Simulated null distribution for one-factor CFA fit and loadings under PCM unidimensionality

Generates a parametric-bootstrap null distribution against which observed one-factor categorical-CFA results can be compared. The simulation draws iterations datasets from the fitted PCM (or RM, for dichotomous data) using the observed item parameters and a resampled person distribution; each simulated dataset is fitted with lavaan::cfa(..., ordered = TRUE, estimator = "WLSMV") and both the three fit indices (CFI, RMSEA, SRMR) and the per-item standardized factor loadings are recorded. Because the simulated data satisfy the PCM unidimensional assumption by construction, the resulting distributions are the "expected" reference for what a correctly fitting unidimensional model produces at this sample size and item structure.

Usage

RMdimCFACutoff(
  data,
  iterations = 250L,
  percentile = 99,
  output = c("list", "kable"),
  parallel = TRUE,
  n_cores = NULL,
  verbose = FALSE,
  seed = NULL,
  estimator = "WLSMV"
)

Arguments

data: A data.frame or matrix of item responses (non-negative integers, 0-based). One column per item, one row per person.
iterations: Integer. Number of parametric-bootstrap iterations. Default 250.
percentile: Numeric in (50, 100). The strictness of the cutoffs. Default 99. Fit indices use a one-sided cutoff in the unfavourable direction (CFI from below; RMSEA and SRMR from above); standardized loadings use a two-sided central interval covering percentile% of the simulated distribution (an item is flagged when its observed loading falls in the outer 100 - percentile%, split across the two tails).
output: Character. Only "list" (the default) is supported and the function always returns the simulation object. "kable" is retained only to raise an informative error: tables now come from RMdimCFA.
parallel: Logical. If TRUE (default), uses parallel processing via mirai. Falls back to sequential if mirai is not installed or n_cores cannot be resolved.
n_cores: Integer or NULL. Number of parallel workers. When NULL, getOption("mc.cores") is consulted; if neither is set, sequential is used.
verbose: Logical. Show a progress bar (default FALSE).
seed: Integer or NULL. Master seed for reproducibility.
estimator: Character. The lavaan estimator passed to lavaan::cfa(). Default "WLSMV". Other limited-information estimators that produce robust/scaled fit indices (e.g., "DWLS", "ULSMV") are also accepted; full-information ML is rejected (incompatible with ordered = TRUE).

Value

A list (the simulation object), with components:

simulated: data.frame with one row per successful iteration and columns iteration, cfi, rmsea, srmr.
simulated_loadings: data.frame with one row per successful iteration: an iteration column followed by one column per item holding the simulated standardized loading.
percentile: Numeric: the strictness setting used.
cutoffs: Named numeric vector (cfi, rmsea, srmr) of one-sided fit-index cutoffs at the chosen percentile.
loading_cutoffs: data.frame Item, low, high — the two-sided expected loading interval per item.
actual_iterations: Number of successful MC iterations.
sample_n: Number of complete cases used.
sample_n_total: Number of respondents in the raw input data, before the complete-case filter.
sample_has_na: Logical. Whether the raw input data contained any missing values.
n_items: Number of items.
item_names: Character vector of item names.
is_polytomous: Logical: was a PCM (vs RM) fitted?
estimator: The lavaan estimator used.

Details

This function only generates the simulated reference. To obtain the observed-vs-expected tables, pass its result to RMdimCFA; for the figures, pass it to RMdimCFAPlot.
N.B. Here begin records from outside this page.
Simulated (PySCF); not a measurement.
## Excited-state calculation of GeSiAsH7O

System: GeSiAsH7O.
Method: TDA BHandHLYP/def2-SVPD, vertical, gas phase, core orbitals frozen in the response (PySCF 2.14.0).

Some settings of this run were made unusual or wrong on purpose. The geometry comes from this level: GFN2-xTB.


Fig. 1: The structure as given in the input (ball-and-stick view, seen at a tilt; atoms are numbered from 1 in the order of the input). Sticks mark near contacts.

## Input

Generative model. The data-generating process for each simulated dataset is the PCM (or RM) fitted to the observed data, with persons drawn from the empirical theta distribution (resampled with replacement). This means the simulated data perfectly satisfy the PCM unidimensional assumption.

Estimation model. The CFA on each simulated dataset uses a single-factor model with all items as ordinal indicators (F1 =~ I1 + I2 + ...), fitted with WLSMV by default. Reported CFI / RMSEA are the Satorra-Bentler-scaled variants (cfi.scaled, rmsea.scaled) for consistency across iterations; SRMR is reported unchanged. Standardized loadings are the est.std of the =~ paths from lavaan::standardizedSolution().

Why a null distribution. A perfectly PCM-unidimensional dataset will typically not yield CFA fit indices at their ideal values (CFI = 1, RMSEA = 0), nor identical loadings across items: PCM uses a logistic threshold structure while WLSMV uses a probit link via the polychoric correlation matrix, and finite samples add sampling variability. The simulated distributions capture both, giving a more honest reference than rule-of-thumb cutoffs derived under continuous-data ML.

Iteration failures. Some simulated datasets cause WLSMV to fail (non-positive-definite polychoric matrix, boundary thresholds, empty categories). Failed iterations are dropped; actual_iterations reflects the number that succeeded.

References

Yuan, K.-H., & Bentler, P. M. (2000). Three likelihood-based methods for mean and covariance structure analysis with nonnormal missing data. Sociological Methodology, 30(1), 165-200. doi:10.1111/0081-1750.00078

Rosseel, Y. (2012). lavaan: An R Package for Structural Equation Modeling. Journal of Statistical Software, 48(2), 1-36. doi:10.18637/jss.v048.i02

Examples

# \donttest{
if (requireNamespace("lavaan", quietly = TRUE) &&
    requireNamespace("eRm", quietly = TRUE)) {
  data("raschdat1", package = "eRm")

  # Few iterations for a fast example; use 250+ in real analyses
  sim <- RMdimCFACutoff(raschdat1[, 1:8], iterations = 50,
                        parallel = FALSE, seed = 1)

  # Observed-vs-expected tables
  RMdimCFA(raschdat1[, 1:8], cutoff = sim)

  if (requireNamespace("ggplot2", quietly = TRUE)) {
    plots <- RMdimCFAPlot(sim, data = raschdat1[, 1:8])
    plots$loadings
    plots$fit
  }
}

# }